The suspected New Zealand shooter carefully modeled his attack for an internet age. He live-streamed the massacre, shouted out a popular meme slogan and published a long, rambling manifesto replete with inside jokes geared for those steeped in underground internet culture.

All that makes Brenton Harrison Tarrant, the man charged with murder for the attack Friday on mosques in Christchurch, the latest person to allegedly commit mass slaughter alongside a targeted appeal to online communities that breed extremism.

Prior to killing six people in Isla Vista, California, in 2014, Elliott Rodger posted an online video and circulated a lengthy document full of grievances. He was later found to have ties to a misogynistic online group known as “incels,” or “involuntary celibates,” who sometimes call for violence against women. Last year, Robert Bowers, the man charged with killing 11 people at a Pittsburgh synagogue, posted threats on Gab, a social media site popular with white supremacists.

Read More: The longest 10 minutes of my life

Recruitment with and proliferation of extremist ideals is nothing new — in person or online. People who want to discuss such ideas are bound to find each other, said Daniel Byman, a senior fellow at the Brookings Institute. But whereas small groups might have once met up in real life, now people can go online and find large groups to reinforce and encourage their ideas almost instantly.

People do things online that they might be hesitant to do in real life, Byman said. That can range from harmless acts, such as emailing someone you would be too intimidated to approach at a party, to sharing, building on and encouraging extremist views and violence.

“It enables you to be bolder,” Byman said.

Online sleuths quickly connected the livestreamed video to posts made by the same user on 8chan, a dark corner of the web where those disaffected by mainstream social media sites often post extremist, racist and violent views.

Tarrant’s manifesto spread quickly on 8chan Friday. The 74-page screed espouses white supremacist views even as it contradicts itself. Some saw similarities to the 1,500-page manifesto written by Anders Behring Breivik, a Norwegian right-wing extremist who killed 77 people in 2011.

The Tarrant document seemed intended to feed the online communities he took part in, in part by “trolling” common internet themes and outlooks with ironic mockery.

“Were you taught violence and extremism by video games, music, literature, cinema?” Tarrant asks himself in the essay.

“Yes, Spyro the dragon 3 taught me ethno-nationalism,” he writes, seemingly sarcastically. That passage references a video game for Sony’s PlayStation console intended for children 10 and up.

“Fortnite trained me to be a killer and to floss on the corpses of my enemies,” he continued, only to abruptly contradict himself in a classic trolling move: “No.” Fortnite is a popular online battle game.

Mary Anne Franks, a law professor at the University of Miami and president of the Cyber Civil Rights Initiative called for greater oversight of social platforms after Tarrant’s manifesto and attack.

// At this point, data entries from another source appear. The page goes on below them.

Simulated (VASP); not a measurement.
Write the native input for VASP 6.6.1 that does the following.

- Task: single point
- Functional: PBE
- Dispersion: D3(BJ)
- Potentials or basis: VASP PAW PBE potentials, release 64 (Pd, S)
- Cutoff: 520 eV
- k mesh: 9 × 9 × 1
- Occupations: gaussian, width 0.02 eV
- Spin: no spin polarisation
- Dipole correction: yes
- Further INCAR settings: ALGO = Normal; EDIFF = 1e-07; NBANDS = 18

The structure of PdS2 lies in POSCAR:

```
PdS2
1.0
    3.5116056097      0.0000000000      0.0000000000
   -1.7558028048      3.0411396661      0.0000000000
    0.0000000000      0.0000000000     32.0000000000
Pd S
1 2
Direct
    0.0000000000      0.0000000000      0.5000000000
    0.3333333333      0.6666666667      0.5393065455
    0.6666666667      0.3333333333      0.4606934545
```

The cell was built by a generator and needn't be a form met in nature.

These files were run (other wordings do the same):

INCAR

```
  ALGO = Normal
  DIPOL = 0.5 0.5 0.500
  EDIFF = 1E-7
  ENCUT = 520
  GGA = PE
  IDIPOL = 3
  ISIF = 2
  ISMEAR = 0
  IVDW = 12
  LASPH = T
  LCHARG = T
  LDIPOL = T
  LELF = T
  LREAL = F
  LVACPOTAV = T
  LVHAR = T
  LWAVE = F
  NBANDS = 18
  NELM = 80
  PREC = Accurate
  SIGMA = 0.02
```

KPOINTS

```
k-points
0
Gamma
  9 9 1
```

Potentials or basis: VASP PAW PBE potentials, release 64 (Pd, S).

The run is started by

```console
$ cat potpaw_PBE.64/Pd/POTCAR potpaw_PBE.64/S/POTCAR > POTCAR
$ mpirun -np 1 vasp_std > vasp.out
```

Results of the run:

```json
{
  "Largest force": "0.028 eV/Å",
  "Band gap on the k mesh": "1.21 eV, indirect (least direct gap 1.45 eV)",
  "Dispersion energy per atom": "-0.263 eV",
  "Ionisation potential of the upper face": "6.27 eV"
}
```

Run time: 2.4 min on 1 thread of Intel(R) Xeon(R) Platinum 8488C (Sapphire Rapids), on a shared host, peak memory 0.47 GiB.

“It’s pretty clear the person involved here was radicalized online,” she said. “The conversations in these chat rooms and message boards, with in-jokes and memes, are part of a cultivation of a certain kind of radical person in these spaces.”

Still, it can be hard to pin his actions on his behavior online, said Hannah Bloch-Webha, a law professor at Drexel University. “I don’t think society understands enough about the role of propaganda and violent speech in provoking actual violence,” she said.

In a live-streamed video of his attack on two mosques in Christchurch, New Zealand, the shooter says “Remember, lads, subscribe to PewDiePie.” That’s a reference to Felix Kjellberg, a popular YouTuber who has faced considerable controversy of his own over videos that included anti-Semitic jokes and Nazi imagery.

But again, Tarrant’s meaning wasn’t straightforward, since he was repeating a popular internet meme crafted to help PewDiePie claim the largest number of followers on YouTube. Kjellberg condemned the attack in a tweet Friday and said he was “sickened” by the use of his name.

The act of livestreaming the attack was in itself a sign of how far internet culture has permeated the physical world. People regularly stream daily events now, said Byman of the Brookings Institute, including their confrontations with law enforcement.

The shooter did his research, said Rabbi Abraham Cooper, associate dean of the Simon Wiesenthal Center, a Jewish human rights organization. “He found information online, he found validation, he found an ideology and a purpose in life that led directly to what he did,” Cooper said.

Social media is at the center of this increasing challenge, he said. Facebook, YouTube, Twitter and other sites that allow people to upload their own content have faced fierce backlash for letting violent and hate-filled posts and videos spread.

The companies eventually halted the spread of the New Zealand shooting livestream Friday. But many say they were too slow, and argue the video shouldn’t have gone online in the first place.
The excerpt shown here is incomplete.